They say a film can be measured by how often you check your watch, with the modern equivalent being a smartphone slipping out of your pocket. When watching Dracula Untold, the first feature film by Gary Shore, the audience lit up like starry night with iPhones and androids shining beams of light into the theater: boredom. The audience was bored, really bored, and I was too. Dracula Untold is bad, the worst sort of junk food, purchased, consumed, and quickly regretted. At some point during the viewing, you will ruminate on the greater loss: the money spent on your ticket or the time wasted watching. I have yet to personally decide. It’s not fun, certainly not funny, and least of all not amusing. Dracula is as if a montage of monster movie tropes was stretched and stretched, leaving awkward gaps in the narrative that need to occupied. Stupidity was used like spackle, and the result is incompressible. In the same way Batman Begins was a revisionist take (at least cinematically) on the caped crusader, Dracula reimagines the title character as a romantic hero, a William Wallace with fangs. The irony is that there’s nothing wrong with a flamboyant fantasy premise: such is the essence of the B movie. But Dracula Untold fails to satisfy on even the basest of levels.

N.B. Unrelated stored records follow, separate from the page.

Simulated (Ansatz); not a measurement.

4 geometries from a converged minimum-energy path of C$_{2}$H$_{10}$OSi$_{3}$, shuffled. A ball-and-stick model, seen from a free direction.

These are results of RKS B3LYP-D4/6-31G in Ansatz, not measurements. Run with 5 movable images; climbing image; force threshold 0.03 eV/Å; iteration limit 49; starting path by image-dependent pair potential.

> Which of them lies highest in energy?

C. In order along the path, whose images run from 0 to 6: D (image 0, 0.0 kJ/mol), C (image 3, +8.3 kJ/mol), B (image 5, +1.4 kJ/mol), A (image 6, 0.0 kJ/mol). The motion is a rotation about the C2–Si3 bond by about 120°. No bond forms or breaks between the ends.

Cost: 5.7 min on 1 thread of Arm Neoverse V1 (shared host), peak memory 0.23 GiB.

Like the other fantasy film (based on a graphic novel of the same name) 300, the story catalyst is the threat of Turkish invasion. To sustain the Turkish Empire, couriers travel between ruled cities demanding a massive crop of children—including royalty—to be trained as combatants in the Turkish army. Vlad (Luke Evans), a prince of Transylvania, was offered as part of this system and, against all predictable odds, became a warrior famous for his ferocity. Covered literally and figuratively with scars, he returns home as the prized lord, but when it comes time to give his own son, he refuses. It’s an obvious convenience that in a nearby cave is a skulking vampire lord (a wonderful Charles Dance), with whom Vlad receives vampire powers as part of a deathly pact.
Dracula gives its exposition like it’s talking with its mouth full: you really only get the general idea of what the film is trying to say. The film, more sleepwalker than nightwalker, lumbers through its fairytale story points like a someone giving a powerpoint presentation by reading off the slides. The mere inclusion of classic story tropes, like the supernatural pact that ends in X amount of time, visa vi Cinderella, doesn’t get credit just for showing up, and mostly comes off as insipid and lazy. Of the fantasy reimaginings that have become such a cash prize of movie studios—like the terrible Alice in Wonderland and this year’s flat Malevelent—the only film that has the decency to have an imagination was Snow White and the Huntsman. Little did I know that the modestly enjoyable Kristen Stewart/Chris Hemsworth vehicle would be the epitome of this strange genre. It did so much more than just show up, and even had the courtesy to film select scenes in 65mm film. The filmmakers clearly had a passion for the product, and it showed.
The ingredients are all there—dark greyscale skies, a lead actor with a Batman jawline and a genuine feeling of torment, intermittently ‘cool’ effect scenes—but they couldn’t be more undercooked. A classic trope is the wandering disciple, a character who worships and loves the power of a supernatural figure and becomes a submissive servant. Since that’s a staple of some horror, naturally it’s in Dracula Untold, but it’s given so little screen time that it’s obvious it was included for the pure sake of stuffing as much shit from other, better, movies in as possible. So much of Dracula feels like an afterthought one hopes there’s a substantially longer director’s cut, that the studio sucked the talent from the final film in an effort to “streamline”, but there’s no evidence beyond the absence of both content and quality to suggest this If it weren’t for the cast—who, it must be said, do appear to try—there would be little to enjoy. Even with an asinine script without an ounce of depth, Luke Evans is a charismatic lead, and his performance is a promise of better future roles. The closest point of comparison for Dracula aren’t other grim fantasy adventures, but Charlie Kaufman’s Synecdoche, New York. Like that film, the meaning behind scenes, characters, and even lines of dialogue, are uncertain, obtuse, and, at best, merely esoteric. The result is an inadvertently head-spinning 90 minute movie watching experience, and one of the year’s more unpleasant.